Bold as civil rights activist Rosa Parks requesting a front row seat, this year Black History Month’s usual television line-up will be shaken up by another definitive racism-bashing moment.  Race-O-Rama, a potently funny, yet serious look at America’s biggest taboo subject—race—promises to propel our culture’s both subtle and blatant lingering racism into the forefront of national debate.


Direct, in-your-face, humorous and irreverent, VH1’s Race-O-Rama series is an encore engagement and on-going collaboration with groundbreaking underground culture provocateurs, the ego trip collective.  Based on the success of their previous collaboration with VH1, TV’s Illst Minority Moments special that aired last February, the series promises to open up minds with a stark but humorous look at our ignorance on” the R word”, “the race issue”, a.k.a. “the new pornography” according to ego trip.


Three one-hour shows, “Blackaphobia”, “Dude, Where’s My Ghetto Pass” and “In Race We Lust”, scheduled for late February are based on the vision of ego trip, a quintet of multi-cultural and racially-mixed mavericks: Sacha Jenkins, Elliott Wilson, Chairman Mao, Gabriel Alvarez and Brent Rollins.  Nailing a place on Entertainment Weekly’s list of the Top 25 Funniest People in America, the crew of agit-pop journalists and publishers of the defunct, indie cult-hit mag, ego trip, are co-authors of ego trip’s Book of Rap Lists and ego trip’s Big Book of Racism!, the latter of which caught the attention of executives at VH1.

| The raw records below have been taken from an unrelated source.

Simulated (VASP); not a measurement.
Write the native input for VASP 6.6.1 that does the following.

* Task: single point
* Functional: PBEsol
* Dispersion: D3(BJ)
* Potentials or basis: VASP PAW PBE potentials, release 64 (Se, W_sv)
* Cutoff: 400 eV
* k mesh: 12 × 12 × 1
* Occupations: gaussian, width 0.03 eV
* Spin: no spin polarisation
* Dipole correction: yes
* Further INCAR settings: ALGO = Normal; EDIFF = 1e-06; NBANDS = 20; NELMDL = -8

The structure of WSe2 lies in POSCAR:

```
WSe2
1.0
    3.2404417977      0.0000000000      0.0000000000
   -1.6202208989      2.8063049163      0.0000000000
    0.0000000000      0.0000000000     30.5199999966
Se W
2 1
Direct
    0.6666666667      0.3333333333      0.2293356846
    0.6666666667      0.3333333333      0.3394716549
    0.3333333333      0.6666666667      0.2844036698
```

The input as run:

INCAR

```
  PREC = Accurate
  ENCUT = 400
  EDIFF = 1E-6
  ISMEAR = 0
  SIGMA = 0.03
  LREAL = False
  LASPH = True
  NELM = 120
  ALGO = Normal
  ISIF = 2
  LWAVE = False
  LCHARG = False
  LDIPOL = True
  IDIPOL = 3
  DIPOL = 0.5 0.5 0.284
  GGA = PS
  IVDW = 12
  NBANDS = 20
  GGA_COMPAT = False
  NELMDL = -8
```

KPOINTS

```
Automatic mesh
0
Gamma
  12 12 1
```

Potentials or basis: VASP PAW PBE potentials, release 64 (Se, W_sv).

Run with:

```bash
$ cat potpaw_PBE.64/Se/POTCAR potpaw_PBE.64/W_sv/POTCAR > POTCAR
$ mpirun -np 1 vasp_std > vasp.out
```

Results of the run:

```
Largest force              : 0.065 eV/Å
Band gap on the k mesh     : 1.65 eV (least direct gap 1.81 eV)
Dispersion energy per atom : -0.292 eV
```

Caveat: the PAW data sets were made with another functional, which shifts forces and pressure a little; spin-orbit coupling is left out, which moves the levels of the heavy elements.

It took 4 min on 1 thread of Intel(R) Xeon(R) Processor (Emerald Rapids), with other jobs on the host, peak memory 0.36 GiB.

“Joey Anuff, a producer at VH1, contacted us, telling us he was extremely interested in seeing if we could turn some of the content in the Big Book of Racism into a TV series,” Elliott Wilson says, original co-founder of ego trip magazine with Sacha Jenkins and currently editor-in-chief of hip-hop’s fastest growing magazine, XXL, “After doing a magazine and two successful books, it’s fine time for us to get another shot at the small screen.”


“Most of the time VH1 just looks back at the stuff we love, or makes us laugh or whatever,” Joey Anuff, supervising producer at VH1 says, “But when you look at ego trip’s books, you see they’re looking at the same stuff with a much more charged lens.  In a way they’re the perfect VH1 project.”